Monday, December 19, 2011

I Melt With You - Movie Review

I Melt with You is a movie that kind of bummed me out.  I saw the cast and I was pretty enthusiastic about watching it, especially given the premise.  You've got Thomas Jane, Jeremy Piven, Rob Lowe and Christian McKay starring as a bunch of old college buddies that reunite once a year and take a week's vacation to party.  I was thinking it might be a different take on The Hangover.  However, you quickly learn this is a 'serious' film, but not in a good way.

Once again, this review will be spoiler heavy, so be warned.

Even with the serious tone, you'd still kind hope for maybe a thoughtful movie about guys dealing with getting older and getting into middle-age.  Instead, it's just a bunch of dudes drinking and doing tons of drugs.  There's no real setup or anything.  Minutes into the movie this is happening.  I'm not sure I've seen this much cocaine done in a movie since Scarface.  Rob Lowe's character is supposed to be a doctor, and also appears to be their supplier.  I think they tried to first show that they were being careful by having Lowe do periodic checkups on them, but this stopped early on.  At one point, Lowe literally takes a handful of pills and swallows them to show off to some kid.  You don't even know what the pills are.  I'm thinking, 'No effing way!'  You'd be dead in minutes taking that many drugs at once, but anyway.
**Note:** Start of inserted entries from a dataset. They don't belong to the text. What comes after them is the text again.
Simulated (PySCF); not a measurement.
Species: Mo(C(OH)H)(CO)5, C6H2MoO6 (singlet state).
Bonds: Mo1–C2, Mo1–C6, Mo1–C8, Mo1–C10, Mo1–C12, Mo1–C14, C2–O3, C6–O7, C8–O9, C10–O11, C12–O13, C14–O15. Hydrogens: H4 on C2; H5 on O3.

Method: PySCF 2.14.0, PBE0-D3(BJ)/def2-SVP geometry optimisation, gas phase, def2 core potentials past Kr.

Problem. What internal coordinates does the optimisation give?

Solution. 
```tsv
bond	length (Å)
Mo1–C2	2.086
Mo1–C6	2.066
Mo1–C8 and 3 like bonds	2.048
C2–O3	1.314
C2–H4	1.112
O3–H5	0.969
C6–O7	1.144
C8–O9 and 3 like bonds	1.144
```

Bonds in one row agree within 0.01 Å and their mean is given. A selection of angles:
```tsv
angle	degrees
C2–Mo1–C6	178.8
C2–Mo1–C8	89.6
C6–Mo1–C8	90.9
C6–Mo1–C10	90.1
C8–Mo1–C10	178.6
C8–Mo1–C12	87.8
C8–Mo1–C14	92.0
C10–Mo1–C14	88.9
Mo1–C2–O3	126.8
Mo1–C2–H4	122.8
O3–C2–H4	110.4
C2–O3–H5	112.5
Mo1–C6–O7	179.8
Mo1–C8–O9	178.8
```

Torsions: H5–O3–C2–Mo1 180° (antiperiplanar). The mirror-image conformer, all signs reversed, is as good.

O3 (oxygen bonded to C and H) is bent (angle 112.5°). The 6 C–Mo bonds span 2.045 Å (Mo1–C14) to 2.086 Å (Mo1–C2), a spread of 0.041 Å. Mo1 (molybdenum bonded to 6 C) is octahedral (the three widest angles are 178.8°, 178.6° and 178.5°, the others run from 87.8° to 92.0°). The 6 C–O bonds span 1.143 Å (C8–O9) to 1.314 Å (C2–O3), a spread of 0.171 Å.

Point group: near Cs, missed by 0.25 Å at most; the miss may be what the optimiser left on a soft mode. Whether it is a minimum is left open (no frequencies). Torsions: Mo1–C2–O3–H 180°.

So on the third or fourth day of this 'vacation', they have a party with a group of younger locals (one of them played by porn star Sasha Grey).  Christian McKay's character, who's apparently gay, but never comes right out and says it, mumbles something about killing the only person he's loved.  He clearly feels guilty about it.  The next day, the remaining guys find him dead in the shower.  He left a suicide note that I guess had some huge meaning to the other guys because they totally freak out about it.  However, they don't tell you what the effing letter says.  You have to infer everything until the very end.  It's clearly a reference to some pact they made when they were younger.  Piven's character says it's all bullshit and he's not going to go through with something they agreed to as dumb kids.  He's got a wife and kids and responsibilities.  He leaves, which is the only smart thing any of these guys did in the movie.  It's pretty sad when Jeremy Piven's character is the voice of reason.  That ought to tell you something.

Before this happens, Piven wants to call the cops to let them know about the suicide, but Lowe and Jane wont' let him.   Instead they bury him out back, which again, is freaking stupid.  Now, when I said Piven was smart for leaving, it was short lived, because he comes back out of some kind of code of honor.  Jane then smothers him with a pillow and they bury him out back as well.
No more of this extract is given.